I’ve read quite a few blog posts lately regarding software estimates. Should we estimate epics, stories and tasks or not? Are estimates useful to software development teams or are they a waste of time? Do estimates add value to the development process or are they inaccurate and misleading?
As is often the case, the answers depend on your context. For example, an experienced team working in a familiar environment will find it easy to accurately estimate new epics, stories and tasks. A less experienced team working in an unfamiliar environment will have a difficult time estimating anything reliably.

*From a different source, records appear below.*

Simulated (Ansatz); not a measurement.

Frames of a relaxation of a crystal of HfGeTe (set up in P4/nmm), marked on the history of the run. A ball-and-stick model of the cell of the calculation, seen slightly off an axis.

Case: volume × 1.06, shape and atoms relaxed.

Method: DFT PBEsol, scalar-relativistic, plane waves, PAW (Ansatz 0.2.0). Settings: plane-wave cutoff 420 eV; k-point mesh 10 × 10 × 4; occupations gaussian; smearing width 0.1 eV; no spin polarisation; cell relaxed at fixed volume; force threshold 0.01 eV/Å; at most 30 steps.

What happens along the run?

Are estimates worth the effort?
If a development team’s estimates are unreliable, is it worth the effort? Yes and no. It may be worthwhile as a learning experience if nothing else. The team needs to have some idea of how complex new stories are. However, it’s probably not worth it from a business planning perspective. Businesses need accurate information to operate successfully.
Let’s look at this from a different perspective. I think we can agree that small activities are easier to estimate than larger ones. For example, if I ask you how long it will take to add a confirmation dialog box to a web form, your answer will likely be very precise. If I ask you how long it will take to create a complex database query and display the results, your answer will likely be less precise.
Keep user stories small and simple.
So, perhaps the real issue isn’t whether to estimate or not. Perhaps we need to think about what’s being estimated and how the estimate is being delivered. If you want your estimates to be reliable, your best bet is to derive stories that are small. In fact, if the stories are small enough, why bother to estimate them at all?
I recommend getting your sprint backlog stories down to one or two days of work. If you have 10 stories, you’re in the range of 10-20 days with 15 being the most likely. Want to be more accurate? Ten stories that are each 4-8 hours of work amount to 5-10 days in total with 7.5 being most likely. Worst case? You’re a couple of days late rather than a week or more.
By keeping user stories small and simple, estimates add little value. Some will argue that estimates are needed to derive a final delivery date for the project. Not true! The business establishes the delivery date. The software development team does the best it can to complete as many stories as possible within the time allowed. That’s how agile software development is supposed to work.